How to Select the Best CRM for Financial Services
CRM for Financial Advisors
Strong client relationships directly link to business growth and profitability in banks, insurance agencies, wealth management firms and financial services institutions.
Growing client relationships at scale requires Customer Relationship Management – which is both a customer strategy and supporting technology. In this post, I'm going to focus on the technology side, or more specifically share how to find the best CRM for financial services firms.
Most financial services institutions have a CRM application. But for many it's more of an electronic rolodex than an automation tool to systemically aid advisor productivity and grow customer relationships at scale.
Sometimes that's because the business model has changed since the CRM system was implemented. Leading financial services firms have shifted from a self-centric, product-focused or transaction-based business model to a client-centric model. And many times, their CRM system is unable to support that new business reality.
Fortunately, several CRM systems are expressly designed for financial services firms and customer focused business models. Because of their industry fit, they deliver the specific capabilities needed by bankers, financial service planners and wealth management advisors, and at the same time decrease the need for software customization and prolonged training.
In this post I'll share these essential requirements and the three CRM applications that deliver the highest fit and ROI.

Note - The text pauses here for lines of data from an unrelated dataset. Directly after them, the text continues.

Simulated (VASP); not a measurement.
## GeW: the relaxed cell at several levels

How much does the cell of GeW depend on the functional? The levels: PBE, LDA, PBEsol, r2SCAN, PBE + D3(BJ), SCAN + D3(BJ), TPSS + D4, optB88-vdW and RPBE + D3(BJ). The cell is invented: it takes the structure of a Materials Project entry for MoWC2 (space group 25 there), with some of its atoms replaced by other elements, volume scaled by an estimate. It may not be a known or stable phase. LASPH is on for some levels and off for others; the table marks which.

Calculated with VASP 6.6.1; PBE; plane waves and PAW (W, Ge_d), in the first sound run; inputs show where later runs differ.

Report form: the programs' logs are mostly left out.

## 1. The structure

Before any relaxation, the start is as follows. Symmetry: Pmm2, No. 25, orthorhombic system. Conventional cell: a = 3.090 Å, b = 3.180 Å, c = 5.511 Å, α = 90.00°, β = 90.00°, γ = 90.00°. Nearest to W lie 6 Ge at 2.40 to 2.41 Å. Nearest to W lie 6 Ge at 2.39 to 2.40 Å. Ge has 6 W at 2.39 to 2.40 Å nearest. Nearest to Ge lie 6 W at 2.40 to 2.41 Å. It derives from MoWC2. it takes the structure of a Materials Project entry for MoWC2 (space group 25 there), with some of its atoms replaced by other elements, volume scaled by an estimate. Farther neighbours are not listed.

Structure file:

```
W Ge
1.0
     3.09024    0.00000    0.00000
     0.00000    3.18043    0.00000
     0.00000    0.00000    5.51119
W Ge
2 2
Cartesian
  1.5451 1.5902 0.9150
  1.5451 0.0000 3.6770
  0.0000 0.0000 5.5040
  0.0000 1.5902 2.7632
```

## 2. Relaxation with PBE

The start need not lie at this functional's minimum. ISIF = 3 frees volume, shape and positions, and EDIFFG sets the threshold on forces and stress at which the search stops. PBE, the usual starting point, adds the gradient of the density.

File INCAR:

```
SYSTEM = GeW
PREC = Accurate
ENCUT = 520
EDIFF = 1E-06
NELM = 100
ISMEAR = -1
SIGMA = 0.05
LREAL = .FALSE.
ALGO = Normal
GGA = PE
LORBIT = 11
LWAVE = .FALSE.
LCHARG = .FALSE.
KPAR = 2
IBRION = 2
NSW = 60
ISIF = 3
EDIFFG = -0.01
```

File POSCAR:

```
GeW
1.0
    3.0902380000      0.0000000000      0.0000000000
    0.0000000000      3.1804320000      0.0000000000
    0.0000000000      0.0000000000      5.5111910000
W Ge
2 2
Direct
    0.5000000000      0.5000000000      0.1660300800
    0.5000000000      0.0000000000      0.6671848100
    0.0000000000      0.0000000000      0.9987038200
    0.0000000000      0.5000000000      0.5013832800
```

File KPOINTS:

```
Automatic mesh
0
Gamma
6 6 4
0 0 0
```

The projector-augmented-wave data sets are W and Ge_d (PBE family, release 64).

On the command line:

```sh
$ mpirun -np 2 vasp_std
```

CRM to Increase Customer Acquisitions
Below are some of the most important CRM capabilities to increase client acquisitions.
Lead Lifecycle Management
Acquiring new clients requires an inflow of leads. Most CRM systems include a marketing cloud that performs digital lead tracking, lead acquisition, lead scoring, nurture campaigns and lead transfer to financial advisors when those leads become qualified or sales-ready.
For new leads that are not yet sales-ready, the marketing cloud nurtures those leads with drip campaigns until the lead demonstrates clear buy signals. The marketing clouds may use lead distribution models such as round robin, but more often direct leads to a designated agent or advisor based on company's location, territory, specialization, financial product interest or a combination of these factors. Lead lifecycle management ensures new leads are automatically scored, distributed to the right person and acted upon timely.
New customer onboarding is a unique, and quite often time-consuming process, in the financial services sector.
Fortunately, CRM systems designed for financial services automate onboarding and KYC with pre-populated forms, guided facilitation and workflow automation to manage outside department requests and approvals. The system produces and distributes forms, tracks the approval status and next steps, and notifies advisors and others when tasks and approvals are complete. Or when the tasks get delayed, the workflow initiates escalations. And all these processes enforce compliance with regulatory requirements.
CRM customer onboarding improves staff productivity and speeds time to revenue. The best CRM software for banks and financial service firms extracts data from the onboarding and KYC processes to the CRM account profile and Account Plan so the financial advisor has a jump start in growing the customer relationship and AUM.
Guided Sales Processes
The best CRM system helps private bankers, insurance brokers, financial service advisors and wealth management professionals grow their book of business. And this is an area where the right CRM software for financial services professionals really stands out.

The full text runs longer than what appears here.